In the autumn of 2025, the teaching of a new module was unfolding across the University of Essex Campus. Across corridors, accommodation blocks, study spaces, social media feeds and in everyday moments student lead Social Marketing campaigns were being implemented.
This newly launched module, designed and delivered for the first time by Dr Abhisek Kuanr and Dr Jordon Lazell, asked students to do something unusual. Rather than solely learn from case studies, textbook examples and analysis of past campaigns, students were tasked to design and launch their own. Not hypothetically. Not safely contained within the classroom. But live, visible, and real.
Social Marketing has risen in interest over the last few years, with students requesting more information about this topic as a desirable career pathway. In short, Social Marketing refers to the application of marketing principles and techniques to influence behaviours that benefit individuals and communities for the greater social good.
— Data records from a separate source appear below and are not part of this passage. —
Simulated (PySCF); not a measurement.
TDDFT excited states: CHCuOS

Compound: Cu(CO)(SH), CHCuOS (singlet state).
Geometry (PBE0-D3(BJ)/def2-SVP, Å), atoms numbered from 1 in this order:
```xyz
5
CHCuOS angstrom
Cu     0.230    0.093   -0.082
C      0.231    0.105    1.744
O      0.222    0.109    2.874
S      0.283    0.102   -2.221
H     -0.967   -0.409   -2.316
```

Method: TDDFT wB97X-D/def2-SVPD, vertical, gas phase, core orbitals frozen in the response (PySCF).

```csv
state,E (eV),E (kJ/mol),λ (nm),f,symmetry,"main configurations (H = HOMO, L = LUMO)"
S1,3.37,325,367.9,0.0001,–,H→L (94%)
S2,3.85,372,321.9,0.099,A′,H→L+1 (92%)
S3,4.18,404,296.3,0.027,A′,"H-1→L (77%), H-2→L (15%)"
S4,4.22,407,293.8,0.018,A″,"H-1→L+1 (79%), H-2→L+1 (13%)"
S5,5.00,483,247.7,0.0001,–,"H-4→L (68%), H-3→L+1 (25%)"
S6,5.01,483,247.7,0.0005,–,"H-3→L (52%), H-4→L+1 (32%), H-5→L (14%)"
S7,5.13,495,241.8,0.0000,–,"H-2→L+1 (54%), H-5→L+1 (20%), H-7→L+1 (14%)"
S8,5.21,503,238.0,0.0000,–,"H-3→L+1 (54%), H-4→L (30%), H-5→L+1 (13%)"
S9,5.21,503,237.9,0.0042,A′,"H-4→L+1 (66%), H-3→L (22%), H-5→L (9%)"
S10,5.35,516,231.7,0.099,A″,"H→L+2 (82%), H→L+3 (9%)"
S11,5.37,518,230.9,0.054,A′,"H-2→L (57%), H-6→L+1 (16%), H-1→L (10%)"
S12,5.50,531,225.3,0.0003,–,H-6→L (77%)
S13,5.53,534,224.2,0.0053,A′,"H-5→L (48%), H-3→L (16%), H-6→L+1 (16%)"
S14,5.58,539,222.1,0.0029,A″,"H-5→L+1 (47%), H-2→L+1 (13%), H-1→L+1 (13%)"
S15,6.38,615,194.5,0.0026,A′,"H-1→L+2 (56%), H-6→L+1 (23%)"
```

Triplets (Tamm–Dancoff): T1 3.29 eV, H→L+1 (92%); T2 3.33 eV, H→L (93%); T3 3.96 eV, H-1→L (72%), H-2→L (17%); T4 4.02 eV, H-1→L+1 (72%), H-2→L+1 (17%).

Right from the beginning of the module students were encouraged to think about how small design choices influence everyday decisions. For example, asking students to develop a marketing pitch for a humble bottle of water to communicate a wider story of brand sustainability and social good. Whilst these first exercises were deliberately modest, this was just an introduction to the larger task that followed.
Very quickly, the centre of gravity shifted away from the classroom and towards the students themselves.
Working in small teams, students became social impact organisations. Each group identified a social issue they recognised from their own lived experience on campus and to be translated into a specific behaviour they wanted to influence. Not just a change in attitudes or issue awareness, but a practical behaviour change.
Students were responsible for everything that followed. Framing the issue. Understanding the audience. Choosing tone and channels. Designing materials. Launching the intervention. Observing what happened. Reflecting honestly on what worked and what did not.
What emerged was not a set of neat campaigns, but a collection of thoughtful, messy, human attempts to change behaviour in real contexts.
Exhibit 1 : Beyond the Mirror Campaign
The campaigns students developed reflected issues they were already navigating in their own lives.
Some focused on late-night noise in student accommodation, reframing being quiet not as enforcement or restriction, but as peer respect and shared responsibility. Their posters, memes, and reels used humour and familiarity to prompt small changes such as lowering voices, using headphones, or closing doors gently. Students observed peers stopping to read, scanning QR codes, and even leaving handwritten feedback about how noise affected their sleep, studies, and sports performance.
Others addressed wellbeing and self-perception in quieter ways. One group transformed an everyday mirror into a space for reflection, inviting students to pause and write anonymous thoughts about stress, confidence, and identity. What began as a simple installation quickly became a shared space of expression, with social proof building as more notes appeared.
Another set of projects tackled loneliness and connection, designing simple prompts that encouraged students to check in on one person each week. Rather than heavy messaging, these campaigns relied on relatability, warmth, and digital formats students already used, reaching thousands through short-form video and stories.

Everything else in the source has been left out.